头图
This article was first published on the Nebula Graph Community public account

1. Project Background

Weilan is a knowledge graph application for querying technologies, industries, enterprises, scientific research institutions, disciplines and their relationships. It contains tens of billions of relationships and billions of entities. In order to make this business run perfectly Up, after research, we use Nebula Graph as the main database to carry our knowledge graph business. With the product iteration of Nebula Graph, we finally choose to use the v2.5.1 version of Nebula Graph as the final version.
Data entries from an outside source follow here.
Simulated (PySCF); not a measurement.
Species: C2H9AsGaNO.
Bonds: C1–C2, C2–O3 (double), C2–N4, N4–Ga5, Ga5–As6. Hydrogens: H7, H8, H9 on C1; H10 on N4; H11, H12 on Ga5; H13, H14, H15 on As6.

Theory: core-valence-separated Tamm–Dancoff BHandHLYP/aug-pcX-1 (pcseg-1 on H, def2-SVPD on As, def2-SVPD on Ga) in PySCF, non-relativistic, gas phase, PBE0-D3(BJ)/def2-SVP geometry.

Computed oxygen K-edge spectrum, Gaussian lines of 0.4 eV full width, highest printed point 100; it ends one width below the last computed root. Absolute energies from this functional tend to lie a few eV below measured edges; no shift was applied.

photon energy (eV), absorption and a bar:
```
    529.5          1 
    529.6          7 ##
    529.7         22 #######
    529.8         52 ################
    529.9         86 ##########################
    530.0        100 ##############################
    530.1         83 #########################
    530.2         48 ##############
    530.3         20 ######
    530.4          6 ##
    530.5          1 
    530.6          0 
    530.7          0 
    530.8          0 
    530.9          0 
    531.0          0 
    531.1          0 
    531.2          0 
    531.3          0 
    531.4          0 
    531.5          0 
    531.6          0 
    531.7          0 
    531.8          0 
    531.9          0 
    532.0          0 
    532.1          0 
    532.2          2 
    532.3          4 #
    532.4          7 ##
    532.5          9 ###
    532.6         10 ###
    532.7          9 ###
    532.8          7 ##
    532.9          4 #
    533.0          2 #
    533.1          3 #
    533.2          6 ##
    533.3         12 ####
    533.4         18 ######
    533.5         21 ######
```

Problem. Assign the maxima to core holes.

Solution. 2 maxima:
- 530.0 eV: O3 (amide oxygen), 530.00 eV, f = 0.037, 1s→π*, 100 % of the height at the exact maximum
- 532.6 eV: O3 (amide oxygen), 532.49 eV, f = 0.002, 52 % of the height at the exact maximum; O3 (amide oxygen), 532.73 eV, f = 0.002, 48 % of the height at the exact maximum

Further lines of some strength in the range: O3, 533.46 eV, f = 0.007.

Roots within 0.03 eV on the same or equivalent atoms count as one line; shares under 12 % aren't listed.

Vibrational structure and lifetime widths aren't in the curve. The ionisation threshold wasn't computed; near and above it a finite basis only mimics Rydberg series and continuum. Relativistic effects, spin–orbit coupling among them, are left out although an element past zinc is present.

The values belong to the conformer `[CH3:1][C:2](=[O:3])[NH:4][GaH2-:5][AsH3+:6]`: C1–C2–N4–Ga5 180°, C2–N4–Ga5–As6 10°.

2. Why choose Nebula Graph?

In the field of open source graph databases, there are undoubtedly many options, but in order to support knowledge graph services for such large-scale data, Nebula Graph has the following advantages over other graph databases, which is why we choose Nebula Graph:

  1. Less memory usage

In our business scenario, our QPS is relatively low and there is no high fluctuation. At the same time, compared to other graph databases, Nebula Graph has a smaller idle memory footprint, so we can configure machines with lower memory by using Go and run the Nebula Graph service, which definitely saves us money.

  1. Use the multi-raft consensus protocol

Compared with traditional raft, multi-raft not only increases the availability of the system, but also has higher performance than traditional raft. The performance of the consensus algorithm mainly depends on whether it allows holes and granularity segmentation. In the application layer, whether KV database or SQL, can successfully use these two characteristics, the performance will definitely not be bad. Since the serial submission of raft is extremely dependent on the performance of the state machine, even on KV, the op of one key is slow, which will significantly slow down other keys. Therefore, the key to the performance of a consistent protocol must be how the state machine can be parallelized as much as possible, even if the granularity of multi-raft is relatively coarse (compared to Paxos), but for the raft protocol that does not allow holes Still, there is a huge improvement.

  1. The storage side uses RocksDB as the storage engine

As a storage engine/embedded database, RocksDB is widely used as a storage side in various databases. More importantly, Nebula Graph can improve database performance by adjusting RocksDB's native parameters.

  1. fast write speed

Our business requires frequent and large writes, and Nebula Graph can achieve an insertion speed of 20,000/s even in the case of vertices with a large amount of long text content (3 machines in the cluster, 3 copies of data, 16 threads to insert) speed, while the insertion speed of no attribute edge can reach 350,000/s under the same conditions.

3. What problems did we encounter when using Nebula Graph?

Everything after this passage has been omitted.